Steering is illegal - the insured can take his car where he wants to be fixed - but because it's a matter of semantics and inference and delaying tactics, it's hard to prove when it happens. However, a class-action lawsuit brought by more than 500 repair shops in 36 states is going after "the top insurance companies" because of it.
Their efforts have been joined by at least one attorney general, US Senator Richard Blumenthal has asked the Department of Justice to investigate, and a CNN investigation has claimed to find numerous instances of the alleged practice. It's said these preferred shops "do the absolute bare minimum" in repairs and are using cheaper recycled and aftermarket parts, or worse, that aren't as safe as the manufacturer recommended replacement parts. One shop owner in Louisiana showed CNN a cracked Toyota Tacoma headlight that looked to have been scavenged from a previous accident, yet it was sent to him to use as an insurance-approved replacement part. He said that if he refuses to use that part or those like it, the insurance company takes its business elsewhere.
The Louisiana Attorney General's office also supplied photos of second-rate car parts that didn't perform like they should have in subsequent accidents. Louisiana has sued State Farm and is lining up to sue other insurers, and the Mississippi attorney general is preparing to sue.

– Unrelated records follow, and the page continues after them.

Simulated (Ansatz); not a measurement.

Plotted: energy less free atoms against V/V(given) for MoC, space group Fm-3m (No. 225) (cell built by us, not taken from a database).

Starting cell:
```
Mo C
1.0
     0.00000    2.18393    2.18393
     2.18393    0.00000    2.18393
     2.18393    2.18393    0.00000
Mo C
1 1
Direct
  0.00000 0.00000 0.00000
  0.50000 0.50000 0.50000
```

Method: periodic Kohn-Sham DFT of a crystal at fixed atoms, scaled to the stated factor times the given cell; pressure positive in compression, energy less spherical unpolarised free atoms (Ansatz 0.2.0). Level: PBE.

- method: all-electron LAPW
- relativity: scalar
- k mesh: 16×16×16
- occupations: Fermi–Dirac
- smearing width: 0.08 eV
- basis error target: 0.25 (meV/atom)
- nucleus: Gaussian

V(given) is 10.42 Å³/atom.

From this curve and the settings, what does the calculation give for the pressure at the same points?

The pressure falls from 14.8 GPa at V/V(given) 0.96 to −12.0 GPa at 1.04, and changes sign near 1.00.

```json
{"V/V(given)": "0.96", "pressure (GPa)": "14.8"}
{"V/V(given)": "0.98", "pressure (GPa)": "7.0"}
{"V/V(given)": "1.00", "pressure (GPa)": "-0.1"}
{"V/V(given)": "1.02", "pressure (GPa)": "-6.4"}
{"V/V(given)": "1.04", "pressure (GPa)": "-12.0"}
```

This isn't a new fight, nor the first for Mississippi or Louisiana or State Farm: a Mississippi body shop sued State Farm in 1996 alleging steering, and the plaintiff won "a reported multimillion-dollar settlement" in a sealed judgment; State Farm was hit with another multimillion-dollar judgment in Illinois; a Long Island Press investigation in 2009 found the same practice in use at Progressive, as did a New York appellate court in a case that ran from 2007 to 2012; and a group of Florida body shops suing insurers have amended their complaint just this month saying they have proof that insurers are matching one another's rates. Insurance industry reps say the practice doesn't exist because it wouldn't be in their interest to use bad parts, that the preferred shop system is better for customers and their premiums, and attorneys for the industry couch the fight as a free speech issue. The courts will soon get another chance to weigh in.